Best practices for scaling Kubernetes Clusters

Best practices for scaling Kubernetes Clusters

Best Practices for Running Cluster Autoscaling

To ensure optimal performance when using Autoscaling, consider the following best practices:

  • Specify resource requests for your pods to ensure that Autoscaling decisions are based on accurate resource requirements
  • Use Pod Disruption Budgets (PDBs) to prevent pods from being terminated too abruptly during disruptions, especially if high availability is critical
  • Define Node Limits Appropriately: configure your node pools carefully, ensuring the maximum number of nodes does not exceed 10. If you require more than 10 nodes, please contact us
  • Avoid running additional autoscaling on your clusters as they may conflict with the Cluster Autoscaling operations

Pod Disruption Budgets (PDB) configuration

A well-configured Pod Disruption Budget (PDB) is crucial for maintaining application availability and ensuring smooth operations during scaling, upgrades, or maintenance activities. Improperly set PDBs can lead to several issues that impact both application performance and autoscaling efficiency. 

Common PDB Issues and Their Impact 

  1. Overly Strict PDBs 

Configuring a PDB with excessive restrictions can prevent Kubernetes from disrupting pods during critical operations. For example, if a deployment has 4 replicas and the PDB is set with minAvailable: 4, Kubernetes cannot disrupt any pod during activities like upgrades or resizes. This strict configuration blocks essential processes such as autoscaling, node maintenance, or cluster upgrades, leading to delays and inefficient resource usage. 

  1. Overly Lenient PDBs 

A PDB with insufficient restrictions, such as minAvailable: 1 for deployment with 4 replicas, allows up to 3 pods to be disrupted simultaneously. While this configuration enables flexibility for scaling and maintenance, it risks application instability or degraded performance if the remaining pod cannot handle the workload. 

  1. PDB Conflicts with Autoscaling 

Incorrect PDB settings can interfere with cluster autoscaling policies, preventing nodes from being added or removed effectively. For instance, if a StatefulSet is configured with replicas: 1 and minAvailable: 1, Kubernetes cannot schedule the pod elsewhere during node draining, effectively blocking the process and preventing cluster scaling.

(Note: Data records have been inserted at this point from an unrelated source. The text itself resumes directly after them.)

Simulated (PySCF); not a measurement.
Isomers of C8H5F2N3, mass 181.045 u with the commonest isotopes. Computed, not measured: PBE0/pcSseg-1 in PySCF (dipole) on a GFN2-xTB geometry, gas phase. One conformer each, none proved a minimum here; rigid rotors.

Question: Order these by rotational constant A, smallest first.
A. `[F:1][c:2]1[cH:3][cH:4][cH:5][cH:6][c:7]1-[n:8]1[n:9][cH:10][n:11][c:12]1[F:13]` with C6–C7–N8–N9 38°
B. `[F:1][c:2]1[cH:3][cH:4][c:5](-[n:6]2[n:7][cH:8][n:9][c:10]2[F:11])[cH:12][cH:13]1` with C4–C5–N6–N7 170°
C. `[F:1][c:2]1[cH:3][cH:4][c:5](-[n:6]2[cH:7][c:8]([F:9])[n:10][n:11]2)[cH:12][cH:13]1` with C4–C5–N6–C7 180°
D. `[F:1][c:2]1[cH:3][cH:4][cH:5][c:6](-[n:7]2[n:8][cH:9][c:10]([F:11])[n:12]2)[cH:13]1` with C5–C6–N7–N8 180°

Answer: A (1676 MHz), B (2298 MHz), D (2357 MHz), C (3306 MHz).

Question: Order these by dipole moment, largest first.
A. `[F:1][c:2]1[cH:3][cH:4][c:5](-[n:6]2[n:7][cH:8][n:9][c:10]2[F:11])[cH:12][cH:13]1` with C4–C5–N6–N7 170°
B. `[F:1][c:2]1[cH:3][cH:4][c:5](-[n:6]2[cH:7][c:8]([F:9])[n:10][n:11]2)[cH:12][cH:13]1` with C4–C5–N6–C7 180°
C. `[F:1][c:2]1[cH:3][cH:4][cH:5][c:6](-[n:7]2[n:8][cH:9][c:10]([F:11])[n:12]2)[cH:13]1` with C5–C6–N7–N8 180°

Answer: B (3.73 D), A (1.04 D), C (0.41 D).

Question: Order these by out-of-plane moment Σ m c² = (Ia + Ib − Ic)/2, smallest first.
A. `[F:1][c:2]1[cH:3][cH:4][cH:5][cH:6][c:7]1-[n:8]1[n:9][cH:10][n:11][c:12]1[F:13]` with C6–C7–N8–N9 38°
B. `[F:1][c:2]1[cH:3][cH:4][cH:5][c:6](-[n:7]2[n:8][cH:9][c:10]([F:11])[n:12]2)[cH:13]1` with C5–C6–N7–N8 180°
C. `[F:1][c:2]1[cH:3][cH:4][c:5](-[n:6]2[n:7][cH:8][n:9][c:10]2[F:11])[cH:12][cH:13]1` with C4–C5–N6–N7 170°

Best Practices for configuring PDBs

  1. Balance Availability and Flexibility 

Choose a balanced configuration that aligns with your application’s tolerance for disruption. For example: 

  • For a deployment with 4 replicas, setting minAvailable: 3 ensures at least 3 pods remain running during disruptive actions. This strikes a balance between maintaining application stability and allowing autoscaling and operational flexibility. 
  1. Test PDB Configurations 

Simulate disruptions and observe how the PDB affects pod behaviour and application performance. Testing helps identify configurations that might block critical operations or degrade performance. 

  1. Consider StatefulSets 

Stateful workloads, which often require pod uniqueness and ordered deployment, are particularly sensitive to PDB misconfigurations. Ensure PDBs are carefully tailored to the operational needs of StatefulSets to avoid blocking node maintenance or autoscaling. 

  1. Align PDBs with Autoscaling Needs 

When using cluster autoscaling, ensure that PDBs do not restrict pod disruptions to the point where the autoscaling cannot function efficiently. For example, avoid setting minAvailable equal to the total number of replicas unless absolutely necessary for high availability. 

Cluster Autoscaling and Horizontal Pod Autoscaling Working Together

Cluster Autoscaling and Horizontal Pod Autoscaling (HPA) are complementary features that work together to optimize resource usage and application performance.

Cluster Autoscaling dynamically adjusts the number of nodes in your Kubernetes cluster based on the resource demands of your workloads, scaling the cluster up or down as necessary.

Horizontal Pod Autoscaling automatically adjusts the number of pod replicas in a deployment based on observed CPU or memory usage, ensuring that applications can handle varying loads efficiently.

When used together, Cluster Autoscaling can add nodes to the cluster when HPA scales up pods beyond the capacity of existing nodes, while HPA ensures that the workloads running on those nodes are efficiently scaled based on demand. This combination allows your cluster to flexibly respond to both changes in pod resource requirements and node capacity, maintaining optimal performance while minimizing resource wastage.

Pods that can prevent cluster Autoscaling from removing a node

Certain types of pods can prevent the Cluster Autoscaling from removing a node. For more detailed information on these pods and their behaviour, please refer here.

What kind of consequence can arise from scaling down a Kubernetes Cluster?

Scaling down a Kubernetes cluster will reduce a cluster’s capacity in terms of memory and cpu, and might stop pods in the cluster, ultimately causing problems in the application it serves.
The scaling process does not account for the cluster capacity / current load to scale, so extra attention is needed.

To scale down a cluster, Kubernetes will choose a Node to remove, drain the pods from it, and delete the node.

If an application lives only on the node being drained, and this application makes use of:

  • Local volume (using hostPath or equivalent)
  • nodeSelector
  • node affinity
  • PodDisruptionBudget

Kubernetes might have difficulty draining the node and keeping the pods live, and Kubernetes will hang during the draining process.

To prevent issues on pods during the scaling down of a cluster, the following strategies can be used:

  • Make sure a Pod has multiple replicas on multiple nodes using topology or affinity
  • Use explicit PodDisruptionBudget on the deployments/pods.